Re: [PATCH 1/3] x86: Honour passed pgprot in track_pfn_insert() and track_pfn_remap()

From: Andy Lutomirski
Date: Wed Jan 27 2016 - 00:45:26 EST

On Tue, Jan 26, 2016 at 8:40 PM, Matthew Wilcox <willy@xxxxxxxxxxxxxxx> wrote:
> On Mon, Jan 25, 2016 at 09:33:35AM -0800, Andy Lutomirski wrote:
>> On Mon, Jan 25, 2016 at 9:25 AM, Matthew Wilcox
>> <matthew.r.wilcox@xxxxxxxxx> wrote:
>> > From: Matthew Wilcox <willy@xxxxxxxxxxxxxxx>
>> >
>> > track_pfn_insert() overwrites the pgprot that is passed in with a value
>> > based on the VMA's page_prot. This is a problem for people trying to
>> > do clever things with the new vm_insert_pfn_prot() as it will simply
>> > overwrite the passed protection flags. If we use the current value of
>> > the pgprot as the base, then it will behave as people are expecting.
>> >
>> > Also fix track_pfn_remap() in the same way.
>> Well that's embarrassing. Presumably it worked for me because I only
>> overrode the cacheability bits and lookup_memtype did the right thing.
>> But shouldn't the PAT code change the memtype if vm_insert_pfn_prot
>> requests it? Or are there no callers that actually need that? (HPET
>> doesn't, because there's a plain old ioremapped mapping.)
> I'm confused. Here's what I understand:
> - on x86, the bits in pgprot can be considered as two sets of bits;
> the 'cacheability bits' -- those in _PAGE_CACHE_MASK and the
> 'protection bits' -- PRESENT, RW, USER, ACCESSED, NX
> - The purpose of track_pfn_insert() is to ensure that the cacheability bits
> are the same on all mappings of a given page, as strongly advised by the
> Intel manuals [1]. So track_pfn_insert() is really only supposed to
> modify _PAGE_CACHE_MASK of the passed pgprot, but in fact it ends up
> modifying the protection bits as well, due to the bug.
> I don't think you overrode the cacheability bits at all. It looks to
> me like your patch ends up mapping the HPET into userspace writable.

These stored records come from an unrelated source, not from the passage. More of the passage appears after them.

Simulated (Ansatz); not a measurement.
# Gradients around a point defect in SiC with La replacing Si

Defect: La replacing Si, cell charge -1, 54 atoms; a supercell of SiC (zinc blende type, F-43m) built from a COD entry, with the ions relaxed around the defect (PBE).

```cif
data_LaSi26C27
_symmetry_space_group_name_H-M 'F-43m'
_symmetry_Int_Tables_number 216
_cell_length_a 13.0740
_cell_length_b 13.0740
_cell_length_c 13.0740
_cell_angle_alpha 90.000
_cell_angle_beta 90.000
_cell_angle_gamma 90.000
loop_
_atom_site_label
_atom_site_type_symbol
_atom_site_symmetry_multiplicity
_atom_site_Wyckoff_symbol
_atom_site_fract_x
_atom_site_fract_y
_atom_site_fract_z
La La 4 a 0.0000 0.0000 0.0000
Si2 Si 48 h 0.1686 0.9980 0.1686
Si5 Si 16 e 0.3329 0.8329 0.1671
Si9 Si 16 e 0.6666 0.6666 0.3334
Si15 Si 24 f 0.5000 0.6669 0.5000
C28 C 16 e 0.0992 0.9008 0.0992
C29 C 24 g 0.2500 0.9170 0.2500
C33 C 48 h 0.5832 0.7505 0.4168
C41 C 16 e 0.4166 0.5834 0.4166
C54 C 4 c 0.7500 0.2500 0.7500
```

I sure hope not. If vm_page_prot was writable, something was already
broken, because this is the vvar mapping, and the vvar mapping is
VM_READ (and not even VM_MAYREAD).

> I don't think the vm_insert_pfn_prot() call gets to change the memtype.
> For one, that page may already be mapped into a differet userspace using
> the pre-existing memtype, and [1] continues to bite you. Then there
> may be outstanding kernel users of the page that's being mapped in.

So why was remap_pfn_range different? I'm sure there was a reason.

I don't think that whatever_pfn_prot should ever map a page
inconsistently, but I find it surprising that some of the variants
call reserve_memtype to change the memtype and others don't.

Anyway, this is in no way an objection to your patches.